Note that dimnames can have a names attribute. This names attributed is treated as described in row.names and names.

names(dimnames(mx.tpl))
[1] "row.id" ""      

class

S3 objects are considered alike if the current class inherits from the target class. Note that “inheritance” here is used in a stricter context than in the typical S3 application:

  • Every class present in target must be present in current
  • The overlapping classes must be in the same order
  • The last class in current must be the same as the last class in target

To illustrate:

tpl <- structure(TRUE, class=c("a", "b", "c"))
cur <- structure(TRUE, class=c("x", "a", "b", "c"))
cur2 <- structure(TRUE, class=c("a", "b", "c", "x"))

alike(tpl, cur)
[1] TRUE
alike(tpl, cur2)
[1] "`class(cur2)[2]` should be \"a\" (is \"b\")"

tsp

The tsp attribute of ts objects behaves similarly to the dim attribute. Any component (i.e. start, end, frequency) that is set to zero will act as a wild card. Other components must be identical. It is illegal to set tsp components to zero throught the standard R interface, but you may use abstract as a work-around.

levels

Levels are compared like row.names and names.

srcref

This attribute is completely ignored.

Normal Attributes that Happen To Have Special Names

If an object contains one of the special attributes, but the attribute value is inconsistent with the standard definition of the attribute, alike will silently treat that attribute as any other normal attribute.

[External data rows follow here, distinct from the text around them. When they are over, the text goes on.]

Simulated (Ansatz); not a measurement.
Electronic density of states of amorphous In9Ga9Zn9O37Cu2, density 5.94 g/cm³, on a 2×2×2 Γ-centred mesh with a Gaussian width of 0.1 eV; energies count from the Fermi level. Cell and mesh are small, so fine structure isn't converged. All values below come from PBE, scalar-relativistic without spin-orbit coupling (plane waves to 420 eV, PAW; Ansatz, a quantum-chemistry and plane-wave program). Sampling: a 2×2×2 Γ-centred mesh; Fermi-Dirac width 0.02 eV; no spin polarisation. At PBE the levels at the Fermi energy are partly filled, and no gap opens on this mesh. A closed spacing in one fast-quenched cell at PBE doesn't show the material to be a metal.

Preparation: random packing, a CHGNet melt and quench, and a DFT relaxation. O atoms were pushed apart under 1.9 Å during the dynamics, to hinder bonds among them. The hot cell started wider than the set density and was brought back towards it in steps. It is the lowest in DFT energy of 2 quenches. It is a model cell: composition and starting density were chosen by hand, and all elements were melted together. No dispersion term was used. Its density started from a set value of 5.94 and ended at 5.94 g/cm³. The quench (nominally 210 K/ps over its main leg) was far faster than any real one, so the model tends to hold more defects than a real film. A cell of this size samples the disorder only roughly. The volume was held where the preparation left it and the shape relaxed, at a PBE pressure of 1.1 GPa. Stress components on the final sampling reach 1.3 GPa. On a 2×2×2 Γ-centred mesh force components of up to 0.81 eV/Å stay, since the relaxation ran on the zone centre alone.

Modifying Comparison Behavior

You can use the settings parameter to alike to modify comparison behavior. See ?vetr_settings for details.

Creating Templates

From The Ground Up

You can always create your own templates by manually building R structures:

int.scalar <- integer(1L)
int.mat.2.by.4 <- matrix(integer(), 2, 4)
# A df without column names
df.chr.num.num <- structure(
  list(character(), numeric(), numeric()), class="data.frame"
)

Abstracting Existing Structures

Alternatively, you can start with a known structure, and abstract away the instance-specific details. For example, suppose we are sending sample collectors out on the field to record information about iris flowers:

iris.tpl <- iris[0, ]
alike(iris.tpl, iris.sample.1)  # make sure they submit data correctly

Or equivalently:

iris.tpl <- abstract(iris)

abstract is an S3 generic defined by alike along with methods for common objects. abstract primarily sets the length of atomic vectors to zero:

abstract(list(c(a=1, b=2, c=3), letters))
[[1]]
named numeric(0)

[[2]]
character(0)

and also abstracts the dim, dimnames, and tsp attributes if present. Other attributes are left untouched unless a specific abstract method exists for a particular object that also modifies attributes. One example of such a method is abstract.lm, and it does some minor tweaking to the base abstractions to allow us to match models produced by lm:

df.dummy <- data.frame(x=runif(3), y=runif(3), z=runif(3))
mdl.tpl <- abstract(lm(y ~ x + z, df.dummy))
# TRUE, expecting bi-variate model
alike(mdl.tpl, lm(Sepal.Length ~ Sepal.Width + Petal.Width, iris))
[1] TRUE
alike(mdl.tpl, lm(Sepal.Length ~ Sepal.Width, iris))
[1] "`lm(Sepal.Length ~ Sepal.Width, iris)$terms[[3]]` should be a call to `+` (is \"symbol\")"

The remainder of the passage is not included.